Here is a graph of one day’s temperature as a function of time. 

Graph. Horizontal axis, 9 o’clock to 8 o’clock, time. Vertical axis, 25 to 50 by 5’s, temperature in degrees Fahrenheit. Graph is linear piecewise. Starts at 0 comma 35.

The temperature was \(35 ^\circ F\) at 9 a.m. and \(45 ^\circ F\) at 2 p.m., an increase of \(10^\circ F\) over those 5 hours.

The increase wasn't constant, however. The temperature rose from 9 a.m. and 10 a.m., stayed steady for an hour, then rose again.

  • On average, how fast was the temperature rising between 9 a.m. and 2 p.m.?

    Let's calculate the average rate of change and measure the temperature change per hour. We do that by finding the difference in the temperature between 9 a.m. and 2 p.m. and dividing it by the number of hours in that interval.

    \(\text{average rate of change}=\dfrac{45-35}{5}=\dfrac{10}{5}=2\)

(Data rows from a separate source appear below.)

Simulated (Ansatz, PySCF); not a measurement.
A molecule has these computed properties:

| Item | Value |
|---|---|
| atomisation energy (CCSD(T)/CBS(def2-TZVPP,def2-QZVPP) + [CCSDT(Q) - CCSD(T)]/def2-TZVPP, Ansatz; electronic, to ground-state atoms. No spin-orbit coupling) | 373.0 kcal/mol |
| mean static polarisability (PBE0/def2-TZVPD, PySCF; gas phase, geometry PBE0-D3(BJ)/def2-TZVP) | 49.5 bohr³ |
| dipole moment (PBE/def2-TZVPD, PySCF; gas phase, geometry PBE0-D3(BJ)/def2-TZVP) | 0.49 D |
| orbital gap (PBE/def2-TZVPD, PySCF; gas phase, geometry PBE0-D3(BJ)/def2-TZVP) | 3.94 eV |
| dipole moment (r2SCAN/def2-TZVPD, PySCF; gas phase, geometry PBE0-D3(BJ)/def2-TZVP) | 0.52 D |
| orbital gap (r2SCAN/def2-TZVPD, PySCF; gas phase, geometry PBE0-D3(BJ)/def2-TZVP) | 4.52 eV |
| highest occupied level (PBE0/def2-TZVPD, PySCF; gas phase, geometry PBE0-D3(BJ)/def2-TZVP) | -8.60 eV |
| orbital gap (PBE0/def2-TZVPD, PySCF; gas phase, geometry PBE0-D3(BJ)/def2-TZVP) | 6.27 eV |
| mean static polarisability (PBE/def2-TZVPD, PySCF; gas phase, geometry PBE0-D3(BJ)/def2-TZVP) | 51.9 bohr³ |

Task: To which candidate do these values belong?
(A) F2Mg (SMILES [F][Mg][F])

    On average, the temperature between 9 a.m. and 2 p.m. increased \(2^\circ F\) per hour.

  • How quickly was the temperature falling between 2 p.m. and 8 p.m.?

    \(\text{average rate of change}=\dfrac{30-45}{6}=\dfrac{\text-15}{6}=\text-2.5\)

    On average, the temperature between 2 p.m. and 8 p.m. dropped by \(2.5 ^\circ F\) per hour.

In general, we can calculate the average rate of change of a function \(f\), between input values \(a\) and \(b\), by dividing the difference in the outputs by the difference in the inputs.

\(\text{average rate of change}=\dfrac{f(b)-f(a)}{b-a}\)

If the two points on the graph of the function are \((a, f(a))\) and \((b, f(b))\), the average rate of change is the slope of the line that connects the two points.

Graph of curve. X axis, negative 2 to 4. Y axis, 0 to 3. Curve goes through points a comma f of a and b comma f of b. A dotted line connects the 2 points.